TAIPEI (Reuters) - Lai Ching-te takes office as Taiwan's new president on Monday facing an angry and deeply suspicious China which believes he is a "separatist", and a fractious parliament with an opposition chomping at the bit to challenge him.

Lai will express goodwill towards China in his inauguration speech at the Japanese-colonial era presidential office in central Taipei, and call for both sides of the Taiwan Strait to pursue peace, according to a senior official briefed on the matter.

Beijing views proudly democratic Taiwan as its own territory, and has never renounced the use of force to bring the island under its control. Lai has offered talks, which have been rebuffed, and says only Taiwan's people can decide their future.

Taiwan has faced on-going pressure from China, including regular air force and navy activities close to the island, since January's election victory by Lai, who is 64 and widely known by his English name William.

In attendance at the ceremony will be former U.S. officials dispatched by President Joe Biden, lawmakers from countries including Japan, Germany and Canada, and leaders from some of the 12 countries which still maintain formal diplomatic ties with Taiwan, like Paraguay President Santiago Pena.

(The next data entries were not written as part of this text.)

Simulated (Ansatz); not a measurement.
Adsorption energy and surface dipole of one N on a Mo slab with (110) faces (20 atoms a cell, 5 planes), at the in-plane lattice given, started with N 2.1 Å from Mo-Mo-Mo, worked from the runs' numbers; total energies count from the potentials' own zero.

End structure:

Last week, China's Taiwan Affairs Office said Lai, who it called the "Taiwan region's new leader" had to make a clear choice between peaceful development or confrontation.

His domestic challenges loom large too, given his Democratic Progressive Party (DPP) lost its parliamentary majority in the January election.

On Friday, lawmakers punched, shoved and screamed at each other in a bitter dispute over parliamentary reforms the opposition is pushing. There could be more fighting on Tuesday when lawmakers resume their discussions.